Like a young prince suddenly ascended to the throne, when I first started playing Crusader Kings, I was completely lost. This is without a doubt one of the most complex strategy titles that I have seen, and I have played them all.
Paradox is known for in-depth strategy games. Hearts of Iron, their World War II simulation, was one of the most complex games I have seen so far. But Crusader Kings even beats that one.
Gamers should expect a steep learning curve when popping this game into the drive. However, if you can push through the complexity, the rewards are equally high. This is one of those games where you get out what you put into it.
The game takes place just as Europe is pushing through and trying to awake from the Dark Ages. Instead of huge countries like England and France, the world is divided up into little counties and fiefdoms. In a few places a county or two have combined to make a larger realm, but there are few over-arching leaders. Even people like the king of England do not truly control all of the country like we think of it today.
One of the coolest parts of the game is that you can play as a big fish or a small fry. One of the most fun games I played so far had me in charge of one single, little providence at the onset. Granted I did not become William the Conqueror, but was able to vastly improve my realm and even expand it through skillful marriages and diplomacy, and one single bloody war. In Crusader Kings, like history, there is no winner though there is a long list of losers. Basically you can be declared the winner, but so long as you improved your country and your family’s fortunes you can consider it a good run.
Interestingly enough, conquest is not the overall goal of the game, though in truth it plays a huge part in what you do. What you really want is prestige, which is your overall respect as seen by the community of nobles that rule the land. You can get prestige by claiming titles like king or duke of a realm, which mostly involves combat.
However, there are other ways to gain prestige and even territories. If you marry and start a family, you can start sending off your daughters and sons to marry people in rival kingdoms, which strengthen your ties with them. Then you can make another leader your vassal, or become their vassal if required. Family relations are very important in the game, and are one thing you have to work on to be successful. If all else fails, you can try to assassinate key people in your family that are blocking your progress, or rival rulers as well.
You also have to improve your relations with the church, which can be seemingly odd considering all the killing and scheming you are doing. But as a Christian ruler, you will need to improve your piety by donating to the church, taking care of the clergy in your realm and fighting in the crusades when asked. You can also gain acceptance by conquering pagan and Muslim-held lands.
Finally, you will have to research technologies and improve your infrastructure. Technological improvements include things like better bows and armor for your troops, as well as societal improvements like defining the rights of secession and inheritance as well as new forms of art and culture. Infrastructure includes improving the road network through your kingdom, and then charging tolls for people to pass on them, and building up industry.
The combat interface will be familiar to those that play Europa Universalis. You march your armies into battle, but then you don’t have any control over the outcome. Normally the better trained, better equipped, better led and larger force will carry the day. Fortifications built in the defending land also play a major factor.
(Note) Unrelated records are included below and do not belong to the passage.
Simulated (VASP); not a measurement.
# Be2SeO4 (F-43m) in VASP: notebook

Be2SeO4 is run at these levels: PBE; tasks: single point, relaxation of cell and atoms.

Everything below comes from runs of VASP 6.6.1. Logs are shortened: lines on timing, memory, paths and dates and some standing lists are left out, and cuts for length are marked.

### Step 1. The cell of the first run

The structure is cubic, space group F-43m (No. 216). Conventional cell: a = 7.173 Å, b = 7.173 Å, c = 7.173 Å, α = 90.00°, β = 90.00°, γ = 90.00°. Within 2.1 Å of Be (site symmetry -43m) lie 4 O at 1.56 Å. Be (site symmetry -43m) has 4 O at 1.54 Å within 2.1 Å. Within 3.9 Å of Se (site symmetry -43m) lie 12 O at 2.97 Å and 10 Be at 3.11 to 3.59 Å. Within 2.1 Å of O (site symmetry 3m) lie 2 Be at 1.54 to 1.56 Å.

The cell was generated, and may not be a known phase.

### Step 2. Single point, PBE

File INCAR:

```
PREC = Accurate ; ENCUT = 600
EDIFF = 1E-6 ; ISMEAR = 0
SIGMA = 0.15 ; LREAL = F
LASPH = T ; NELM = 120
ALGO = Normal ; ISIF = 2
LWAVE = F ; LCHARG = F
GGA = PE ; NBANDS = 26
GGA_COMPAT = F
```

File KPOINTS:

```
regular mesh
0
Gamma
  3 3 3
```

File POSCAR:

The game keeps your interest by both the ongoing intrigue and also the amazing soundtrack, composed by Inon Zur. GiN interviewed Zur a while back when he was working on the soundtrack for Icewind Dale, and he is without a doubt one of the most talented composers working in the game industry today. He really brings the Dark Ages to life here, with a score that is both inspiring and engaging.
Finally, one of the best parts of the game is that even when it’s over, you can still keep working with the country that has caused you to spend so much of your blood and sweat. If you have gotten things in your realm all shaped up, then you can save your country and then import it into Europa Universalis II, where you can try your hand at continued survival in the Medieval Age.
So Crusader Kings does something I don’t believe any strategy game has done before, and that is creating a way to found a country in one game and then continuing to develop it in another. To follow this chain of events you are probably going to want to clear a weekend, or perhaps take some time off work. The game is also playable over the Internet or a LAN, with a maximum of eight players.
Crusader Kings asks for a lot from players, but it gives a lot in return. Few games are this detailed, but few are also this rewarding. To take a small province of land and its people through the deadly Dark Ages and mold it into one of Europe’s great powers is no easy task, but if you can do it you truly deserve the mantle of Crusader King.